Mike Evans, future Seahawk?
I’m pretty sure Pete Carroll watched this game. Probably while playing acoustic guitar on a baseball bat.
If he was watching, then he was probably drooling over Texas A&M receiver Mike Evans.
Carroll loves big receivers. This team has been searching for a reliable big man since day one. It started with the courting of Brandon Marshall, developed into the Mike Williams project, became the Kris Durham experiment and after flirting with Braylon Edwards, Stephen Williams gets his shot.
Seattle lacks a great possession target with size who can be a difference maker in the red zone. We saw in the Pro Bowl this year how attractive that kind of receiver can be for Russell Wilson (courtesy of Vincent Jackson and Larry Fitzgerald).
But it’s not just about red zone targets. Carroll likes a guy who can win jumps balls and make plays downfield.
Mike Evans put on a master class tonight.
Time after time Johnny Manziel tossed floaty passes in the general direction of Evans. And pretty much every time he jumped into the air in tight coverage and made a play. His final stat line was an eye-popping seven grabs for 279 yards.
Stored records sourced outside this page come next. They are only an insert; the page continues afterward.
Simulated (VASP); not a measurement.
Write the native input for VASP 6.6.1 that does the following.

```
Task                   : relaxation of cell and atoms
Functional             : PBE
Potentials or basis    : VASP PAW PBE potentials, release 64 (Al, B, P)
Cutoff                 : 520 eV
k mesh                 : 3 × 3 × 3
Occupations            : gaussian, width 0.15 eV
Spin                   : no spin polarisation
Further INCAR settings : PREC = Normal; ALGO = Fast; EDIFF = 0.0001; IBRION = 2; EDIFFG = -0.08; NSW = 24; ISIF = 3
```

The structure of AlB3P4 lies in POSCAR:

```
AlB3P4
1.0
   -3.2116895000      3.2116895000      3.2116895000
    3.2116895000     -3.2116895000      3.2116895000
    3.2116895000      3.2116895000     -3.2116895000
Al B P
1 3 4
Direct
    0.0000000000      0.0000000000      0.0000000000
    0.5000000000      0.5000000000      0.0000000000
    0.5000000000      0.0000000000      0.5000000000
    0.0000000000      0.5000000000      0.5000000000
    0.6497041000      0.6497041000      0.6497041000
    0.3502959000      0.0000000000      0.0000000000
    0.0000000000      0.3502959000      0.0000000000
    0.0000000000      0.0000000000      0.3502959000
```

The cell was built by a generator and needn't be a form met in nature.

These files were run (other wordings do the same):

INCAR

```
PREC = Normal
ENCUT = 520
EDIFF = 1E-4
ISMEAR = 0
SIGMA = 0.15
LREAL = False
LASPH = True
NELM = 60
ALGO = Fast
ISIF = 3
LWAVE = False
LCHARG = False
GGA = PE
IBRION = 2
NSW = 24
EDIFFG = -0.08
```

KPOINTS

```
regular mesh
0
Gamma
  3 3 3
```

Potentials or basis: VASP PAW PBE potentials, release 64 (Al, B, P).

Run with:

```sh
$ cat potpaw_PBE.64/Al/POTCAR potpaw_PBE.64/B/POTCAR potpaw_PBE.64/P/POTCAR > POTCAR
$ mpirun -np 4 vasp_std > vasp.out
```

Evans also flashed his athleticism in a 95-yard catch and run for a touchdown (although Alabama’s defensive call on that play was astonishing).
Sure hands. Great body control. High pointing the football. This was a superb performance, defining what teams are looking for in a big receiver.
I half expect Pete and John to be talking about this guy right now.
Evans is 6-5 and 225lbs with a basketball background. If he plays many more games like this he won’t be available to Seattle in the back end of round one. In three games this year he already has 518 yards and three touchdowns.
He has to be a firm focus on our Seahawks radar the rest of the way.
Quarterback talking points
Johnny Manziel is great fun. Things happen when he’s on the field.
There were times today, particularly when A&M jumped to a 14-0 lead, that you imagined him in the NFL pulling off all these magic tricks.
Unfortunately, there were also some things that made you counter that enthusiasm.
The two interceptions he threw were a portrait of his limitations. He’s essentially a gun slinging play maker without the big arm. He’s a chancer. That can be great when it comes off. But in the NFL, Mike Evans isn’t going to make you look this good nearly every time you throw a 50-50 jump ball.
The two picks were ill-advised throws into tight windows. Poor decision making first off, and he hasn’t got the arm strength to really arrow the ball into a tight window on the intermediate level. He can chuck it high downfield and throw a catchable ball. But in the NFL you have to be able to make throws over the middle into tight spots, anticipating a route and guiding your receiver. You also need to be able to throw a big downfield ball on play action (eg Russell Wilson vs New England) with perfect velocity.
I’m not convinced Manziel can do either of those things. A lot of throws have to be to open guys or it’s a 50-50 dice roll.
He’s a hell of a playmaker and I wouldn’t bet against him having some kind of NFL future. But it’ll always be feast or famine. It has to be with him. You can’t put a lid on the playmaking, so you have to accept the consequences. He’s like a gambler playing with someone else’s money. It’s both exciting and potentially infuriating.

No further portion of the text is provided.